Opinion

Deaglán de Bréadún: We need an urgent restoration of serious, non-violent politics

A boy runs past tributes left at the scene where Lyra McKee was murdered in the Creggan estate of Derry city on Thursday night. Picture Margaret McLaughlin
A boy runs past tributes left at the scene where Lyra McKee was murdered in the Creggan estate of Derry city on Thursday night. Picture Margaret McLaughlin A boy runs past tributes left at the scene where Lyra McKee was murdered in the Creggan estate of Derry city on Thursday night. Picture Margaret McLaughlin

Anniversaries can be a moveable feast. The Easter Rising began on April 24 and, strictly speaking, the Irish state commemoration should be held on that exact date. Otherwise it should be on Easter Monday, which occurred on that April day in 1916, but it takes place on Easter Sunday as a rule.

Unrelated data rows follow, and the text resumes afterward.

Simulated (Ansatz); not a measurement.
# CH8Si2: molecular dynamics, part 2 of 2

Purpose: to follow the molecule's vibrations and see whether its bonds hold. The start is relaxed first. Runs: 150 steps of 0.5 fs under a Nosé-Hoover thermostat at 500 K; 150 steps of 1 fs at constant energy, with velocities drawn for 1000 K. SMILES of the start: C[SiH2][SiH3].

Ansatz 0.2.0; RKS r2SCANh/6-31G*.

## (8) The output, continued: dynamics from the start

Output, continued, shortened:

The Belfast/Good Friday Agreement was concluded on April 10, 1998, which is generally treated as the anniversary each year, rather than the religious holiday which gave the pact its most popular designation. Good Friday is such a sombre occasion in religious terms that celebrating the 1998 deal might not really be appropriate for that particular day. Besides, the GFA is not commemorated in the same formal manner that applies to 1916.

Both the Rising and the Good Friday pact are seen as positive occurrences by those who approve of the consequences that flowed from them: in one case, the eventual achievement of independence for much of the island and, in the other, a settlement that created a formal structure for the two parts of a divided community to work together in the common interest.

However, the Rising marked the beginning of a violent conflict whereas Good Friday facilitated the ending of one. Is it legitimate or even logical to support the two anniversaries?

It’s a question I ask of myself since I have tended to take a fairly-balanced approach to both events. However, my attitude to 1916 has become rather more critical in recent years, given the focus on the number of casualties at almost 500, more than half of them ordinary civilians and 17 per cent children or teenagers.

It’s reasonable to suggest that Pádraig Pearse, James Connolly and their friends didn’t have a great grasp of military issues. Writing in a radical Swiss publication shortly after the Rising, the international socialist Karl Radek dismissed the rebellion as a “putsch”, a doomed attempt at a coup d’état which lacked mass support because the oppressed tenant farmers of Ireland had been turned into small landholders through the process of agrarian reform.

A year-and-a-half after the Rising, the rather more successful Russian Revolution took place and Radek became a senior figure in the Soviet administration, before falling foul of the dictator Joseph Stalin and meeting his death in a prison camp.

Radek’s 1916 critique appeared on May 9 and may well have been written a couple of days prior to publication. The executions of the 1916 leaders began on May 3 and continued until the 12th of the month, which didn’t leave him a lot of time to assess the impact of those killings.

The initial reaction of the Irish public to the Rising, certainly on the streets of Dublin, appears to have been largely hostile, but all this changed with the ruthless dispatch of seven signatories to the Proclamation and eight other key figures. As W B Yeats put it so eloquently at the time: “A terrible beauty is born.”

A contemporary of Radek’s and fellow-radical, Karl Kautsky, wrote that “the spirit of militarism” had become dominant in the British government because of the First World War and this led to “stupid, pig-headed and sordid” decisions such as the 1916 executions. Far from extinguishing the spirit of rebellion, those killings “enabled it to blaze up to its full height”.

Whatever one’s attitude to the Rising, it must be admitted that the Proclamation is a well-written document, with its declaration of intent, “to pursue the happiness and prosperity of the whole nation and of all its parts, cherishing all the children of the nation equally, and oblivious of the differences carefully fostered by an alien government, which have divided a minority from the majority in the past”.

For all his devotion to the “sweet and kingly tongue of the Gael”, that fellow Pearse (aided perhaps on this occasion by Connolly) had a good grasp of Anglo-Saxon prose.

Turning to the Good Friday Agreement, US politician Nancy Pelosi’s warning that Brexit must not be allowed to damage the accord has attracted much coverage. But the greatest threat to the GFA is the failure of the DUP and Sinn Féín to restore the power-sharing Executive. May 8 is the 12th anniversary of the day Rev Ian Paisley and Martin McGuinness put aside their differences to begin a power-sharing relationship. We need that spirit back again.

The urgency of restoring serious non-violent politics has been underlined by the tragic and violent death last week of the talented young journalist Lyra McKee. Although we were friends on Facebook, I did not really know her personally but always admired her work and her courage. It is sad beyond words that such a dynamic life-force has been taken from us, but her spirit and memory will remain with us still.